Nearly all types of crime fell in 1998 in Howard County, and police say they will take added steps to reduce false perceptions of high crime and address seemingly minor offenses.
Police said yesterday that the total number of violent crimes -- homicide, rape, robbery and aggravated assault -- decreased nearly 22 percent compared with 1997, from 545 to 427, despite increases in homicides and rapes. The county police compiled the statistics.
Property crimes -- burglary, theft and motor vehicle theft -- dropped 16.6 percent, from 8,694 to 7,249.
Police believe the drop is a result of increased community policing, state-sponsored programming and stronger communication between crime prevention agencies.
"I try to include our residents in our decision-making process and they tend to report things more," said Pfc. Lisa Bridgeforth, a community officer in Long Reach, where the county's state-sponsored "Hot Spot" crime prevention program is located. "I don't just deal with enforcement, but prevention."
Police spokesman Sgt. Morris Carroll credits the department's ability to design programs to target the county's crime. "We are going to continue doing what we are doing," Carroll said.
He said the department also will look at changing people's perception of crime by meeting with communities. Although communities are safer, he said, "A few high-profile incidents have skewed the perception."
But Howard County State's Attorney Marna L. McLendon says fewer crimes don't necessarily mean the county is safer.

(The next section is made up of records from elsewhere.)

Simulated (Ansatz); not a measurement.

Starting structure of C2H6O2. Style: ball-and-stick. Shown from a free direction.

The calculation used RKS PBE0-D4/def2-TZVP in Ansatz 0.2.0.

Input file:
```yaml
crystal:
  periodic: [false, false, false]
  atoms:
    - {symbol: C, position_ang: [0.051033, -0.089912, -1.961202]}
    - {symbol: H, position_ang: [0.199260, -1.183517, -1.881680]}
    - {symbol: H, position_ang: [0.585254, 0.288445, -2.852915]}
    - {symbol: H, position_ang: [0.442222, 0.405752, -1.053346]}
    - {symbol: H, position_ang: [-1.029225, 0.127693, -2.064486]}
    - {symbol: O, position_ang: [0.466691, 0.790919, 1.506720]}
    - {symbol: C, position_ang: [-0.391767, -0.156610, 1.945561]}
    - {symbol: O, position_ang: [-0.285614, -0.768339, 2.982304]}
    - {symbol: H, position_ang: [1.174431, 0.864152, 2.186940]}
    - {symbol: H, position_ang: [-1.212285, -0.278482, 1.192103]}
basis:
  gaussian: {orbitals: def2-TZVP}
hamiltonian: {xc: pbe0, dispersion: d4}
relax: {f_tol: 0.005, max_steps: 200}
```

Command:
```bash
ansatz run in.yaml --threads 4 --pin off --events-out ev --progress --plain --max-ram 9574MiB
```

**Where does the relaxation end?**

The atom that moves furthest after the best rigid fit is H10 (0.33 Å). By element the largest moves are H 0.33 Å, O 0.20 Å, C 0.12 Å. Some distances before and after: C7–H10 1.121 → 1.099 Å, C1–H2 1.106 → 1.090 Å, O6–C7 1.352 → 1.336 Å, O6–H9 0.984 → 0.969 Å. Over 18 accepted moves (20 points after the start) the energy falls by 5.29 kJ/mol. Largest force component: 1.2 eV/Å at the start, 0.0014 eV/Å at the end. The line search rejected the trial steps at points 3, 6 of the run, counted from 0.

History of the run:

"Although that's nice that the numbers are falling, it doesn't matter a hill of beans to people when they have a high level of violence in their communities," said McLendon. "People's perception isn't driven by statistics; it's driven by what is happening next to their homes."
McLendon says her office sees criminals -- including juveniles -- using weapons more often, and juveniles committing crimes at an earlier age.
"The numbers don't tell the whole story," she said.
While other violent crimes decreased, homicides increased from one in 1997 to six in 1998. Rapes jumped from 33 in 1997 to 41 in 1998.
Carroll said those increases were difficult to evaluate because there were so few total incidents. He said that the homicides and rapes are usually committed by people the victims know. Of the six homicides last year, three were domestic-related.
McLendon, noting that there were five homicides in 1996, said, "It looks like 1997 was a blip."
Carroll said the department has tried to address potential increases in domestic-related incidents by referring those calling to appropriate agencies. "We are trying to provide them more resource numbers," he said.
Officials who deal with domestic issues daily said more work is needed to encourage victims to report crimes.
"You really don't know if there is any increase in crime or more reporting," said Cheryl DePetro, executive director of the Sexual Trauma, Treatment, Advocacy and Recovery Center Inc. DePetro said STTAR treated 92 women and men who were raped in 1998. Some victims don't report the crime to police, she said.
Carroll said the department also will focus on catching criminals committing nuisance crimes, such as loitering, disorderly conduct and vandalism, by increasing patrols where residents are reporting the incidents. Doing so will eventually reduce bigger crimes, he said.
"People who are committing nuisance crimes are committing violent crimes," he said.
Earl Jones, who participates in Oakland Mills' community policing program, says the Police Department is on the right track, and the rest is up to residents.
"What concerns me is the lack of education people around here have about crime. Just because you live in Columbia or in the suburbs doesn't mean you're safe," Jones said. "That's silly."